As a result, Al Qaeda moved in force into Iraq, carrying on both attacks against American forces, and then against Shiite Muslims in the country. Iran responded by filling the power vacuum with Shiite supporters such as the Madhi Army. These two groups brought Iraq into the verge of Civil War, before the Sunni backed Al Qaeda was pushed out of the country.

America should have learned valuable lessons from both Afghanistan and Iraq. Regime change in the Middle East is often the prelude to anarchy, violence, and greater bloodshed. And dictatorial regimes can be seen as being far superior to the violence which follows their demise. American styled Democracy does not take root easily in the Middle East, as has been seen in Iraq, Afghanistan, Egypt, Syria, and Libya.

Instead, the current American strategy is still to support and fight for regime change. In the case of Libya, this was successful, and a military campaign ousted Gadhafi from power, leading to his death and the formation of a new government. Around the same time, Mubarak fell from power in Egypt, bringing in new “democratic” elections.

The Arab Spring was touted by pundits, activists, and neoconservatives as being an amazing example of “People Power” rising up against oppressive regimes and overcoming them through willpower and the might of the population. It was seen as being a new wave of freedom and democracy in the Middle East. Very few voices, in the days of Libya’s revolution, sought to criticize the movements in Egypt, Bahrain, Libya, Tunisia, Syria, and Yemen. After all, were not the governments in question corrupt, violent, and despotic? Isn’t the rule by the people the best kind of government?

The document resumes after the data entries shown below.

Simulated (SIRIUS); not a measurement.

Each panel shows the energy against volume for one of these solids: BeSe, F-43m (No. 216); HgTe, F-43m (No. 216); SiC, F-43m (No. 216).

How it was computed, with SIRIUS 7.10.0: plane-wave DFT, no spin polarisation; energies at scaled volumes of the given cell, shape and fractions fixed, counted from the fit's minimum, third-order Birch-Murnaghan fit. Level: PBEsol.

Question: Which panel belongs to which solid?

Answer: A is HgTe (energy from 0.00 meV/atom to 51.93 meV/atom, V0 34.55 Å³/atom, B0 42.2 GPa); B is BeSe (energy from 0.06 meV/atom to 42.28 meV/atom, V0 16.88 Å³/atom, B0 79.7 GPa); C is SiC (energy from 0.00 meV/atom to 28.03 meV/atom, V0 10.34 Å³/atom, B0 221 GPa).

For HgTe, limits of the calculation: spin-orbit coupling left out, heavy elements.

American writers, bloggers, political scientists, and activists were not the only ones watching and rejoicing at the Arab Spring. Al Qaeda was watching events very carefully also. With the death of Usama Bin Laden, and on the run worldwide, Al Qaeda was in dire need of another safe haven, where they could regroup and plan their comeback. The Arab Spring gave them exactly this. It was a movement which posed serious threats to the secular, despotic governments who had so often waged war against them. In every country which has seen regime change, or attempted regime change, the Governments have waged an often brutal war against Al Qaeda and other jihadist groups. Libya, Egypt, and Syria had all sought to destroy their influence and power. And with these governments now crumbling, Al Qaeda saw the creation of more political vacuums. And as we have seen before, whenever there is a vacuum, the Jihadists are quick to try and take advantage of the opportunity.

In a four part series, we will discuss the impact of Al Qaeda and other extremist groups on the Arab Spring, their current successes in Libya, Syria, and Egypt, and the bleak future it poses for the region as they have seized power. Al Qaeda is back with a safe haven. It now has another battle to fight, it now has another source of recruits for their war, and another battle ground to test their skills in. And ironically, they are now fighting on the same side as an often well meaning but hopelessly ignorant America.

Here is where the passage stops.